South Africa in bid for IMF panel job

WASHINGTON (Reuters) – The finance ministers of Singapore and South Africa have emerged as the only contenders to chair the International Monetary Fund’s main advisory committee, IMF board sources said on Tuesday.

Singapore Finance Minister Tharman Shanmugaratnam, a former central banker, is the favorite over South African Pravin Gordhan to head the IMF’s International Monetary and Financial Committee, board sources told Reuters.

The sources said an announcement was expected as soon as Friday if the fund’s managing director, Dominique Strauss-Kahn, can narrow the selection to one. Failing that, the outcome will be determined in a secret vote by the IMF board members.

It would be a first time for either an African or Asian country to hold the post.
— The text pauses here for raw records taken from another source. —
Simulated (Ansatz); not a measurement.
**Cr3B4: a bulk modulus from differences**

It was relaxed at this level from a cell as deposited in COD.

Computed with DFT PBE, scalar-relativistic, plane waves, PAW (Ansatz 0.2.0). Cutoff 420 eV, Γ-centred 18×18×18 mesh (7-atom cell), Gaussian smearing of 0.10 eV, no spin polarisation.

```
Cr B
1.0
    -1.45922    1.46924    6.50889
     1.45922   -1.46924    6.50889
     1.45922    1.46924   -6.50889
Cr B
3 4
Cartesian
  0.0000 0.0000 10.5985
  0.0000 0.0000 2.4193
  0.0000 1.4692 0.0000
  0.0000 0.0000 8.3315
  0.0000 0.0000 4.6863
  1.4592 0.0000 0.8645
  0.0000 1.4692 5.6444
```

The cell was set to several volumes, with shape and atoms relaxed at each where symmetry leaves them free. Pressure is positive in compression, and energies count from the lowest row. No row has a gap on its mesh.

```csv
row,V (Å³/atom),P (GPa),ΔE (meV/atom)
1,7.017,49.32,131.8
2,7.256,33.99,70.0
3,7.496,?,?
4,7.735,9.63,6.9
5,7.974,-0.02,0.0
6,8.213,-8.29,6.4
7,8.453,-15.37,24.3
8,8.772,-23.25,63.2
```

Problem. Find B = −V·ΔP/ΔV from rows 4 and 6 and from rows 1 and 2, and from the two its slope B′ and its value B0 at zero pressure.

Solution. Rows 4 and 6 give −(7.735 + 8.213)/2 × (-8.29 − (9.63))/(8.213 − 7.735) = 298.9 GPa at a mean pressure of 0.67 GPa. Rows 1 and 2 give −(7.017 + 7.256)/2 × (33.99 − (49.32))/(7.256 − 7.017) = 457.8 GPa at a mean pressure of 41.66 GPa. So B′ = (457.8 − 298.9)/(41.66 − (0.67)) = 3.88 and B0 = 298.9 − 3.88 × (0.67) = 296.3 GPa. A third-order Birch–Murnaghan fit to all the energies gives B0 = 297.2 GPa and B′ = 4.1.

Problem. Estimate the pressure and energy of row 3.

Several sources said Strauss-Kahn favored Singapore because of the IMF’s recent push to get Asia on its side as the fastest growing part of the world economy. The Singapore government said last month Tharman was in the running.

Strauss-Kahn has also tried in recent months to put the Asian financial crisis finally behind the IMF, whose invasive policy prescriptions have long been blamed in the region for exacerbating the 1997/1998 meltdown.

IMF officials were not immediately available to comment.

The IMFC seat was left vacant last month by Youssef Boutros-Ghali, who was replaced as Egypt’s finance minister in a cabinet shake-up amid protests to topple Hosni Mubarak.

Domenico Lombardi, a former executive board member at the IMF, said by choosing Singapore the IMF would bring Asia further into its fold at a critical time in the global economy, when world finance leaders are focused on overhauling the international monetary system and tackling trade and financial imbalances.

“This is part of a broader strategy aimed at engaging Asia in the new round of reforms which will be centered on the international monetary system instead of on the IMF itself,” said Lombardi, a senior fellow at the Brookings Institution think tank in Washington and president of the Oxford Institute for Economic Policy.

The IMF has just completed a series of reforms to give emerging market economies in Asia and elsewhere greater say in the institution by boosting their voting power.

Lombardi said Singapore was regarded as a key bridge between East and West, an important factor when it came to addressing tensions between the United States and China over such things as trade imbalances.

“Singapore is uniquely placed to facilitate a dialogue between the U.S. and China,” he added.

On the other hand, if South Africa led the IMFC, it would be a “great achievement for Sub-Saharan Africa,” Lombardi said. “This would go a long way in the long journey initiated by (former IMF chief) Michel Camdessus that sought to make low-income countries regular, fully fledged members of this institution.”

Boutros-Ghali was the first finance minister from a developing country to hold the post, which had always gone to a European except for a brief period when a Canadian held the job.

The committee officially meets twice a year — during the IMF meetings in the spring and fall — to discuss the direction of the institution. It is comprised of finance ministers and central bank governors from 24 countries.

The new chairman will take over at a time of heightened uncertainty in the world economy, with protests sweeping the Middle East and North Africa, and Japan’s devastating earthquake and tsunami raising concerns about the extent of damage to the world’s third-largest economy.